When Axie Infinity, an NFT pet breeding game that allows players to earn money by spending time in the game, released its beta version in mid-2018, it was already a sensational hit. Pre-orders for its axolotl-inspired digital pets, called Axies, generated enough cash to give the developers a one-year runway.
Now, Axie Infinity is one of the world’s fastest-growing video games, with daily active users hitting 800,000 in July, up 4,900% from January’s 16,000. Its popularity is a wild success case for the play-to-earn gaming model, where players create financial value for themselves by trading digital commodities that are part of the in-game economy.
Created by Vietnam-based blockchain startup Sky Mavis, Axie Infinity marries the blockchain-tracked ownership of CryptoKitties with the competitive nature of games like Pokémon Go and Neopets. Users can make money by breeding and trading Axies, sending them into battle, or even building a land-based kingdom for their pets. All of these actions are applications that involve the deployment of non-fungible tokens, or NFTs, to create a fair economy and gameplay environment.
The meteoric rise of Axie Infinity presents a new opportunity for the video gaming sector—an industry that is set to exceed USD 200 billion in value by 2023, rising from 2020’s USD 155 billion—but video games that utilize blockchain remain niche. While Sky Mavis generates income from its Small Love Potion (SLP) utility tokens, its Axie Infinity Shard (AXS) governance tokens allow investors to vote on upgrades to the ecosystem and direct usage of a community treasury. The incorporation of tokens blends gaming with the crypto community, giving digital assets a use case that offers entertainment.
Axie Infinity‘s surging popularity has mounted pressure on the Ethereum network, a blockchain network that is the backbone of the game. “One issue that has been a perpetual thorn in our side is Ethereum network congestion. Network congestion is a tricky beast—with gas fees remaining low for months at a time only to resurface and slow our economy to a standstill,” the company said in a blog post last June.

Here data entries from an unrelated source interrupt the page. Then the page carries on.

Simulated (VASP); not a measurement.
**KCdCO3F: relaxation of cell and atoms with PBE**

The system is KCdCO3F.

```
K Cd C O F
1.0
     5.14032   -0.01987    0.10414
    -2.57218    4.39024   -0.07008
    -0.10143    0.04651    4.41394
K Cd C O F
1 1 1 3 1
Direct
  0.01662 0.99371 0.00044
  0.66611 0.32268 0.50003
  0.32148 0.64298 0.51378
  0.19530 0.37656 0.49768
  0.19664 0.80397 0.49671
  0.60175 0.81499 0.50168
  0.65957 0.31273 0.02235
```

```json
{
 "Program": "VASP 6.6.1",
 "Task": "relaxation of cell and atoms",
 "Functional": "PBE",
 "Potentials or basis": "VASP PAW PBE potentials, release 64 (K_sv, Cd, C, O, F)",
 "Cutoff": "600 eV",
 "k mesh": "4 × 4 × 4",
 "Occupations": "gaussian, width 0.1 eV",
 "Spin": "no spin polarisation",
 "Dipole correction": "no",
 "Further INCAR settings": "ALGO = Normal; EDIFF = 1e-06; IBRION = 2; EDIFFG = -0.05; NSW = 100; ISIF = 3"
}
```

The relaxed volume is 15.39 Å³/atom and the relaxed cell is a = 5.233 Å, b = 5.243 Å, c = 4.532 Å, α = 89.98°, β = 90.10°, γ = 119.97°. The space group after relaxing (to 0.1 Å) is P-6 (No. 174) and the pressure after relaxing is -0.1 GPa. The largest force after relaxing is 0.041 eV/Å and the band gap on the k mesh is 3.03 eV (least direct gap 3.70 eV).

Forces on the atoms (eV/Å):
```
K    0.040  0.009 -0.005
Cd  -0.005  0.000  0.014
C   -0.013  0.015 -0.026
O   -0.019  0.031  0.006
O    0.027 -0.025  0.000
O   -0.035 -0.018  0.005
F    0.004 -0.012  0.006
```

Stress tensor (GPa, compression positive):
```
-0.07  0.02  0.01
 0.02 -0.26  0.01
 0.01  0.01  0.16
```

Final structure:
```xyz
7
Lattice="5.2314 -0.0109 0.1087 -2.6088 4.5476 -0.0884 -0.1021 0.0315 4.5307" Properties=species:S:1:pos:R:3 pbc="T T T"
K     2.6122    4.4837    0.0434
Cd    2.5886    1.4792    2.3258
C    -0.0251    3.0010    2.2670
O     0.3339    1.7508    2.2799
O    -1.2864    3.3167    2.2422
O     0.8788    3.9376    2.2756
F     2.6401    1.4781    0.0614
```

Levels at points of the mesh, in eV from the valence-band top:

This problem has forced the company to upgrade its scaling solutions to offer a fast, cheap, and seamless transaction flow. “We’ve been building the game steadily for three years, but it was only when we migrated our scaling solution—Ronin, an Ethereum sidechain network that was built specifically for blockchain games—that it became a big catalyst leading to the skyrocketing growth,” Axie Infinity’s head of growth, Jeffrey Zirlin, told KrASIA.
Sky Mavis draws revenue from Axie Infinity‘s players by charging them a 4.25% fee when they trade Axies on its marketplace. The company has made USD 287.65 million in the past seven days, making it the decentralized app project with the highest revenue in the world in this period, according to data from Token Terminal.
Introducing Ronin simplified the onboarding process for players who want to play Axie Infinity, but the volatility of cryptocurrencies remains a major concern for some players. To get started, each player has to acquire at least three Axies from the marketplace, but the minimum price for Axies has jumped from around USD 20 last November to USD 307 as of Monday morning, meaning a player now needs to put down more than USD 920 before they can begin playing the game.
When asked if this has hampered user acquisition, Zirlin said it is all about supply and demand. “It [the price] does increase the entry barrier, but we also have to keep in mind that Axies are priced based on the future expected resources and the value of those resources that can be earned with the different Axies,” he said.
The game is known for its play-to-earn feature, but the initial buy-in, no matter what the price point is, makes this game far from accessible to everyone. Zirlin said the firm will make it possible for new players to try the game for free. While players who sign on for the trial cannot earn money through their participation, the process will educate users about the game’s ecosystem as well as the complex cryptocurrency industry.
For Zirlin, the challenge now is finding ways to maintain the game’s large community and formulate actions to make it even more tight-knit. “A lot of it comes down to communication. Making sure that we are communicating with everyone in the network via Twitter or Discord is really important,” he said, adding that Axie Infinity barely invests in marketing, as their users have plugged the game through word of mouth.
The success of blockchain and NFT games like Axie Infinity has changed peoples’ perception of gaming, according to Zirlin. He believes the metaverse may offer new types of careers, adding that video games are one of the few industries where participation won’t be eliminated by job automation.
Animoca Brands, a Hong Kong-based blockchain gaming startup that hit unicorn status two months ago, is another rising star in the industry.
Yat Siu, chairman and co-founder of Animoca Brands, believes that the blockchain is set to herald a wave of economic changes. “At this time, the harsh reality for the vast majority of the USD 155 billion video game industry is that, regardless of how much you spend to acquire in-game assets, you don’t actually own them, are not allowed to make money from them, and could lose them at any time,” he said in a public letter posted on LinkedIn.
“This state of affairs is changing thanks to the fact that blockchain enables true digital ownership and play-to-earn in games, and this is triggering a wave of new economic opportunities,” he added.